Overview

Julie and Sabrina Nangala Robertson are sisters, living and
working in the remote Warlpiri community of Yuendumu in
the Central Australian Desert, northwest of Alice Springs.
They are amongst the most exciting artists of the current
generation of female Aboriginal painters.


Their work draws on the rich traditions of Warlpiri art, but
achieves a distinct and original idiom: clear, intricate, often
monochromatic.


The sisters share a rich artistic heritage as the daughters of the
renowned painter, Dorothy Napangardi (c.1953 - 2013), one
of the pioneering figures of the Aboriginal women’s painting
movement.


It was from sitting alongside their mother as she worked, that
they learnt both their cultural traditions and how to paint. And
this sense of continuity and family connection is enormously
important to their practice. Julie has described their pride in
following in their mother’s ‘footprints’.

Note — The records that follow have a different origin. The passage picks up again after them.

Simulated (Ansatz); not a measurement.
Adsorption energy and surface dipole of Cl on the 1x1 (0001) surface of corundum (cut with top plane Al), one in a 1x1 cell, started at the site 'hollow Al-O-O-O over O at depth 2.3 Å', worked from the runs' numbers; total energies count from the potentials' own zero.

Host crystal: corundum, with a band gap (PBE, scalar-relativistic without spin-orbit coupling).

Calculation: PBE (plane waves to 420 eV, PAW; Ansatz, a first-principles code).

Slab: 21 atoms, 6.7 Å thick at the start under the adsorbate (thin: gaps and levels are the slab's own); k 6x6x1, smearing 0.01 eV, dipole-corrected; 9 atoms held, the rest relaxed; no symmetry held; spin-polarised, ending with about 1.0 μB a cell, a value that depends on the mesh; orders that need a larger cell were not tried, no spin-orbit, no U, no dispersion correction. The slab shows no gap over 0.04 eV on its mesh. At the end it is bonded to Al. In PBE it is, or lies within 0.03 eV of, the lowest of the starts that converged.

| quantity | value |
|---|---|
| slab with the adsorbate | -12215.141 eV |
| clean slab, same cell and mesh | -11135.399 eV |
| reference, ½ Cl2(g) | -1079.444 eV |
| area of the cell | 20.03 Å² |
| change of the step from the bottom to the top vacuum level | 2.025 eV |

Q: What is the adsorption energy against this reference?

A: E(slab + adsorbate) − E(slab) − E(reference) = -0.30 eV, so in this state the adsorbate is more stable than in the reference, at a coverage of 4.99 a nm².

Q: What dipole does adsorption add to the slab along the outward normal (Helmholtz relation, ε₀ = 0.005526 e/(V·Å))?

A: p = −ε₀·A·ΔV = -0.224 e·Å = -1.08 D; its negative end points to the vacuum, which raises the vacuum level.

But, while their own work shares in some ways the daring
innovations of Dorothy Napandardi’s highly distinctive
practice, Julie and Sabrina have forged their own, no less
distinctive and original, visual language.


The finely dotted skeins and grids of their art create shimming
pattens of light. And these intricate webs record the sisters’
familial lands and its origin-stories. Sabrina most often paints
her father’s country: the Ngapa Jukurrpa (Water Dreaming) at

the rocky outcrop of Pirlinyarnu, west f Yuendumu, a place
associated with rain and lightning narratives. Julie’s work
tends to focus on her mother’s birth site of Mina Mina – near
the salt-lake vastness of Lake Mckay, on the borders of
Western Australia. It is a profoundly important women’s site
where ancestral women transformed the landscape and danced
the world into being.


In 2023 Julie’s picture Mina Mina won the General Painting
prize at the Telstra National Aboriginal and Torres Strait
Islander Art Awards, in Darwin.


Footprints is their first exhibition outside Australia. Sabrina
Nangala Robertson will be present for the exhibition closing event.